At the heart of these electric vehicles are Printed Circuit Boards (PCBs). These vital components are essential for the operation of new energy automobiles. PCBs act as the backbone of the vehicle's electronic systems, enabling everything from battery management to motor control. Without advanced PCBs, the complex electronics in EVs wouldn't function.

This article aims to dive deep into the world of new-energy automobile PCB assembly. We'll explore the different types of PCBs used in electric vehicles, their unique features, and their critical roles.

Whether you're an automotive industry professional, an EV enthusiast, or simply curious about the technology behind electric vehicles, this article will provide you with detailed and valuable insights.


Understanding New Energy Vehicle PCBs

Printed Circuit Boards (PCBs) are the backbone of electronic systems in vehicles. In electric vehicles (EVs), they play an even more crucial role. But what are PCBs, and why are they essential in new energy automobiles?

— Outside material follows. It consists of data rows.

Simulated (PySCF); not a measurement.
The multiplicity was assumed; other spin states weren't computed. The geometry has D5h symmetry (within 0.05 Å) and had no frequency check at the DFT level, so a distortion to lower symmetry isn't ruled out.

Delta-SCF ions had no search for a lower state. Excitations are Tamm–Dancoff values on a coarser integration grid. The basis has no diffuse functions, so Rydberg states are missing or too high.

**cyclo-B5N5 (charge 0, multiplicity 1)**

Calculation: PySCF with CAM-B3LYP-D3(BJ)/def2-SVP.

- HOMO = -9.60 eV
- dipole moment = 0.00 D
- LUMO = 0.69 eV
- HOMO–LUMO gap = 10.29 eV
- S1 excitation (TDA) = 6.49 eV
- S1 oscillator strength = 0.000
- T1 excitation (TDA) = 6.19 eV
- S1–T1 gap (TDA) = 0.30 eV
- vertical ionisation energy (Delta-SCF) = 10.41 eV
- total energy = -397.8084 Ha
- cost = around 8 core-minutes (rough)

PCBs are boards that hold and connect all the electronic components in a vehicle. They allow electrical signals to pass between these components, ensuring the vehicle operates smoothly. Traditional fuel vehicles use PCBs for various functions like engine control, lighting systems, and entertainment systems. However, in electric vehicles, their role is much more extensive and vital.

Significance of PCBs in Electric Vehicles

In EVs, PCBs manage complex electronic systems that are not present in traditional vehicles. These include battery management systems, motor controllers, and charging systems. Without advanced PCBs, electric vehicles wouldn't function efficiently or safely.

Comparison Between Traditional Vehicle PCBs and New Energy Vehicle PCBs

PCBs in traditional vehicles are designed to handle more straightforward tasks with lower power requirements. They manage functions like fuel injection, braking systems, and in-car entertainment. These boards are built to withstand the conditions of a fuel-based vehicle, which include exposure to heat and vibrations.

In contrast, PCBs in new energy vehicles are designed for higher power and more complex tasks. They must manage the battery, control the electric motor, and ensure efficient energy distribution. These PCBs are often multilayered to handle the increased electrical load and are built with materials that can withstand higher temperatures and more rigorous operating conditions.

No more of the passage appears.